Santander UK has been fined £32.8m by the Financial Conduct Authority (FCA) for failing to properly process the accounts of deceased customers.
Santander did not transfer funds totalling over £183m to beneficiaries when it should have done, affecting a total of 40,428 customers directly.
And, after it became aware of the issues, the bank failed to disclose the problems to the FCA.
The FCA said the problems “took too long” to be identified and fixed.
“To the firm’s credit, once these problems were notified to the board and senior management, they were fixed properly and promptly, but recognition of the problem took too long,” said Mark Steward, executive director of enforcement and market oversight at the FCA.

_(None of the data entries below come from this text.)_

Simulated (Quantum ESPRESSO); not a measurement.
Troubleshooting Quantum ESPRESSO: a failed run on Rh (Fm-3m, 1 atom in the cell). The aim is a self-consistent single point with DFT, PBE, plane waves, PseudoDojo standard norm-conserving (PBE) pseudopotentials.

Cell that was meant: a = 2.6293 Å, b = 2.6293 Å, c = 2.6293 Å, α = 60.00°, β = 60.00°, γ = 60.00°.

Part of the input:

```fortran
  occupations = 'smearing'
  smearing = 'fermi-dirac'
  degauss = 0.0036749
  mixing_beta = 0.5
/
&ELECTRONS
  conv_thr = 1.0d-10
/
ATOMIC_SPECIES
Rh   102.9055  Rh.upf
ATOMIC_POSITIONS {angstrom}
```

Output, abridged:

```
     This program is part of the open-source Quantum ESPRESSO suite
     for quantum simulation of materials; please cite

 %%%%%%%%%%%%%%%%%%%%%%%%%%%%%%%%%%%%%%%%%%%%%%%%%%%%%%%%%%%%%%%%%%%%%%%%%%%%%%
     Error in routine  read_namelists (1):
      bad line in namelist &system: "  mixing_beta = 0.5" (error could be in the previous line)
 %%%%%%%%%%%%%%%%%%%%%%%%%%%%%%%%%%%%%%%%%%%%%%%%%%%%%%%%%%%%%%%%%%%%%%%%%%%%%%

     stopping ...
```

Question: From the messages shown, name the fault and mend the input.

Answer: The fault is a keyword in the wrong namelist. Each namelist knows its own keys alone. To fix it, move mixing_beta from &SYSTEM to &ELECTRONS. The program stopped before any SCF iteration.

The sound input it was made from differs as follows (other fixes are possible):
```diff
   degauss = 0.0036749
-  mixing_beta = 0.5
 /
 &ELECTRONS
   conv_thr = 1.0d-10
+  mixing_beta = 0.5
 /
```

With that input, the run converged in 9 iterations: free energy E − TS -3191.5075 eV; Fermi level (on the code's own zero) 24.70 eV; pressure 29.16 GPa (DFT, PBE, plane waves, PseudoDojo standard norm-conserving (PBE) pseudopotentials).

There were weaknesses in how Santander organised and controlled its probate and bereavement processes, the FCA said.
This meant that the bank:
- failed to follow-up on communications with deceased customer representatives, which increased the likelihood of cases not being closed
- did not effectively identify all the funds it held which formed part of a deceased customer’s estate
- could not determine whether cases had progressed to closure
As a result, despite Santander being informed that a customer had died, funds would not be transferred to those who were entitled to them.
And in instances where deceased customers had several different bank accounts and investments, the bank failed to identify these funds, which meant that those who were entitled to them remained unaware of the existence of those funds.